Changes for the Catholic Church

By Charlie Mangiardi
The Heights
February 15, 2010

NEW YORK -- Croton-on-Hudson, in New York's suburban Westchester County, is a small, heavily Catholic town with a single parish: Holy Name of Mary. When I moved there in early 1999, the parish had a large role in village life. The masses I attended were always crowded, and we usually had to arrive a few minutes early if we wanted a good seat. The pastor of the Church was a jovial guy named Genarro Gentile we all called him Father Jerry.

About a year later, Father Jerry was removed from our parish. Nobody told us why, although whispers began to spread that he had been touching the children of parishioners. At the time, I dismissed the rumors as unsubstantiated. After all, Father Jerry hadn't gone to prison; he was simply transferred somewhere else. I could hardly believe that he would have been permitted to have a farewell address to my CCD class if he had been an accused child molester.

I was, of course, wrong. We found out later on that Father Jerry had been facing numerous accusations for decades, dating back to the early 1970s. The Archdiocese of New York had covered up the controversy. When it finally became too much for them to handle, they simply moved him away. He wasn't defrocked, or sent to jail, or made to apologize, or anything. Nor was the archdiocese.

The parishioners of Holy Name took it in stride. The scandals that had rocked the Church had not yet boiled over. We didn't know we were part of a larger betrayal by our bishops and cardinals. So we welcomed our new pastor, Father Ken Jesselli, with open arms. It was Father Ken who confirmed me in 2001. It was Father Ken who led us through the painful weeks and months after Sept. 11.

The archdiocese, first under Cardinal O'Connor and then under Cardinal Egan, never intended to acknowledge the predatory nature of its worst priests. It only did so in 2002, when the rapidly growing international scandal forced its hand. It was then that we found out that Father Ken was himself a molester, accused years earlier at his old parish in the Bronx. Rather than being punished, he was eventually rewarded with a promotion to pastor of our parish.
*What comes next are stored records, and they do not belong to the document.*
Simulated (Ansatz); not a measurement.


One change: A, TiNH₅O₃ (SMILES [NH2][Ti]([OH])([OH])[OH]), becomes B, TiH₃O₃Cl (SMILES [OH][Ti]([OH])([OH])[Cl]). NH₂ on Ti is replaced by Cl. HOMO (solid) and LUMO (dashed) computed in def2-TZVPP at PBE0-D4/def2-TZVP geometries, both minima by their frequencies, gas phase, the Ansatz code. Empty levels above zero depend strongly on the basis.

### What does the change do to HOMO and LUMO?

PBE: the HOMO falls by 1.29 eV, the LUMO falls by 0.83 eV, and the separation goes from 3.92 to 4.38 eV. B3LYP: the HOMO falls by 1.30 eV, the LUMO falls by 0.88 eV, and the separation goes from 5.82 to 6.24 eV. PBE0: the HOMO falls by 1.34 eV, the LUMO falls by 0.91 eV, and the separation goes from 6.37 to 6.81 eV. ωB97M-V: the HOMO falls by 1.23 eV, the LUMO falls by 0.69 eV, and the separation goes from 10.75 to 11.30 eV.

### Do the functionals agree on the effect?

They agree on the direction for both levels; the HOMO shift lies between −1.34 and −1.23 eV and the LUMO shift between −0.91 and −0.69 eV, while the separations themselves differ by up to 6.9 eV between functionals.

The Archdiocese of New York exposed me, and hundreds of other Croton children, to the kind of sexual abuse that can destroy a life. I may have gotten through unscathed, but I have never again been able to attend a diocesan service without reservation. Nor have hundreds of other Crotonites, who migrated to the Episcopal Church across the street or simply stopped attending mass. Can sheep ever forgive their shepherds for handing them over to the wolves?

I personally rediscovered my faith when I came to Boston College. I have found the Jesuits to be of a higher ilk than the men that ran my parish into the ground (although, I am aware that they have not been untouched by scandal). This campus has a vibrant and faithful Catholic community; I have many friends whose lives are centered on their faith. Not a single one of them has plans to enter the priesthood. If Pope Benedict wants to truly deal with the scandals, he'd do well to take note of that fact.

Pope Benedict, like John Paul II before him, has treated the scandals like a temporary annoyance. He is an academic, a theologian, and St. Peter's Basilica is the world's tallest ivy tower. He doesn't see once-vibrant churches in New York or Boston, where just a few dozen people attend Christmas Eve mass.

The time has long since passed to lift the requirement that priests be celibate and male. The crimes of Father Jerry and Father Ken would not have been covered up for so long if the Archdiocese of New York had a supply of priests to take their place. I am aware that something will be lost when our priests have families of their own that take precedence over us. In places like Croton, something has already been lost that won't be easily found again. The Catholic Church is on the brink of irrelevancy in the modern world, and its leadership seems blissfully unaware of that fact. It needs talented young men and women to rejuvenate it. Slight upticks in seminary enrollment are not enough.

The sex abuse scandals are nothing less than the Church's biggest crisis since the Reformation, a fact that it has been loath to admit. Pope Benedict is meeting with Irish bishops today and tomorrow to discuss the scandal that has rocked that devout nation. I hope that he'll open his eyes afterward. But nothing he's done to this point leads me to believe that there won't be an abundance of seats available in Irish churches in the future.